Former equipment manager now position coach

UNA running backs coach Courtland Hays looks for a signal during practice Sept. 20. Hays began his football career as an equipment manager for UNA in 2007 and is now the running backs coach.

by Managing Editor Mike Ezekiel

Courtland Hays, the running backs coach for the UNA Football team, has been a mainstay in the program for nearly a decade, but his journey is seemingly far from standard.

Hays worked his way up the ladder under the tutelage of three former or current Division-I head coaches since 2007. The current 27-year-old graduate assistant coach started his nine-year journey as an 18-year-old equipment manager and college freshman.

After Hays’ first semester, former head coach Mark Hudsbeth, who is now coaching Division-I’s Louisiana-Lafeyette, quickly promoted him to head equipment manager.

“I always wanted to go somewhere where I knew I was going to be needed, where I could be used and where I was going to mean something,” Hays said. “For Coach Hud and his staff at the time, they needed someone to come in and do a lot of work. I love being in a place where I was needed.”

Hays continued his nine-year journey when the Lions hired Terry Bowden in 2009, but experienced a setback.

Hays entered his final year of undergraduate school in 2011 when the program could no longer pay the same amount for his head equipment position.

“It was tough,” Hays said. “But I just understood that everything happens for a reason. I knew that I loved football and I loved being a part of this program.”

But the door of opportunity did not stay closed for long.

Although Hays did not receive any scholarship money, Bowden offered him a volunteer spot in the front office to work with former Director of Football Operations Ben Murphy. Hays said he could not refuse.

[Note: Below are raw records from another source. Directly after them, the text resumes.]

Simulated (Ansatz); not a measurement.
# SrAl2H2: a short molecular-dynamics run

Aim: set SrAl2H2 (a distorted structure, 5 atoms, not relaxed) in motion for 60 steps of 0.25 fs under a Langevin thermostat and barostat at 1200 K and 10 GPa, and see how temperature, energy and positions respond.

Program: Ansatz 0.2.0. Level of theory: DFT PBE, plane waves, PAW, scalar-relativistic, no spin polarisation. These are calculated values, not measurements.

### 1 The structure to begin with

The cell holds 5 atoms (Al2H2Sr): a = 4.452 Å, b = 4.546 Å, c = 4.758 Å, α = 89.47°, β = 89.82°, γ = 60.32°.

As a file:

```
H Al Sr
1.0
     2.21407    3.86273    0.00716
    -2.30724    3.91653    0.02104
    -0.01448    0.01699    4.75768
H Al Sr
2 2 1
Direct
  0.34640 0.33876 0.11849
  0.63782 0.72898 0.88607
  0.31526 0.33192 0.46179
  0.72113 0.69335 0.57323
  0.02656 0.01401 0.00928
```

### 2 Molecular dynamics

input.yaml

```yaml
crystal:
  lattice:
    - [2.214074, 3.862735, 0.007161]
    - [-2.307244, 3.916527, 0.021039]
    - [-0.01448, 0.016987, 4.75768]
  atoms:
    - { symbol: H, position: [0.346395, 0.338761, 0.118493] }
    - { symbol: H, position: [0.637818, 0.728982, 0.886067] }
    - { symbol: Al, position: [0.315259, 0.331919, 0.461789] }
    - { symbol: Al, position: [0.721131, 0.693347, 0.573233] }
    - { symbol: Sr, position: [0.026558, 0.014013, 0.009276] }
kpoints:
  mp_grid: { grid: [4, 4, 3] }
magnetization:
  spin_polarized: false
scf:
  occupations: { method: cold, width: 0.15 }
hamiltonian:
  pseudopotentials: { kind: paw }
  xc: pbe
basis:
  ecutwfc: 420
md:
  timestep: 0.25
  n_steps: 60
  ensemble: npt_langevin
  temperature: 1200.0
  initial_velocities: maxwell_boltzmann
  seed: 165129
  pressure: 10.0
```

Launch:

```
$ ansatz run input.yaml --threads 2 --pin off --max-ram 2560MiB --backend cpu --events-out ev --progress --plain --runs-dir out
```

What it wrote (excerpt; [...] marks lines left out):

“I knew this was the right place for me at the time,” Hays said. “I knew I wanted to finish my school here, and Coach Bowden allowed me to be a part of the program. That’s all I needed.”

After Bowden left for the University of Akron after the 2011 season, Bobby Wallace returned to the helm for his second stint. Hays said Wallace found him a spot on the staff as a quality control coach.

“The first year as a volunteer coach was hard,” Hays said. “It was a learning curve because I hadn’t done as much X’s and O’s work. A lot of the stuff I had done was behind-the-scenes. Coming in and learning the X’s and O’s was a challenge for me, but it was what I wanted.”

Hays transitioned to the field in 2012, coaching tight ends before moving to coach running backs the following year. As a graduate assistant, Hays is now in his fourth year coaching and signaling plays.

One of the keys to Hays’ success is his work ethic, said offensive coordinator Steadman Campbell.

“He’s been one of those guys that’s been willing to do whatever’s asked of him,” Campbell said. “He’s had his hand in a lot of different areas over the years.”

Linebackers coach Gabe Poe, who played for the Lions in 2013, said Hays immediately took him under his wing after transferring from West Alabama. The two lived together for nearly two years.

“A lot of people don’t know it, but when I first got here, I spent my first weekend with Courtland,” Poe said. “I didn’t know anybody, and was just hanging out in my room. He texted me and asked me to hang out with him. He was the first person I met that I didn’t already know, and he’s still a good friend of mine.”

Poe said he has enjoyed watching Hays develop as a coach.

“He’s come a long way as far as picking up knowledge of the game,” Poe said. “He’s a really smart football coach. I’m not going to say he’s overlooked, but he’s just waiting on his time to come. He can do whatever he wants to if he sets his mind to it.”

Seth Bullock, who spent six seasons at UNA as an equipment manager, was Hays’ roommate from 2008-11. Bullock said working under Hays from 2007-08 helped him learn the importance of serving others.

“When I came to UNA, he was my best friend from Day 1,” Bullock said. “I’ve always considered him a brother. He’d give you the shirt off his back, and you won’t find a more dedicated person to the football team than Courtland.”

Hays leaves a lasting impact on his position players, said former running back Diamond Simmons.

“He’s closer to our age, so he could relate to us and could coach in a way we could understand it,” Simmons said. “If it wasn’t for him breaking the film down for us and doing all the behind-the-scenes work he did, we might not have been conference champions.”

Hays said while his journey has been a roller coaster, he is looking forward to helping UNA win its fourth conference championship in a row, all while continuing through the coaching carousel.

“It’s not been conventional,” Hays said. “Not everybody’s story is the same. It doesn’t really matter where you start as long as you know where you want to go and stay determined. You have to have good people around you, and I’ve been fortunate to have that here.”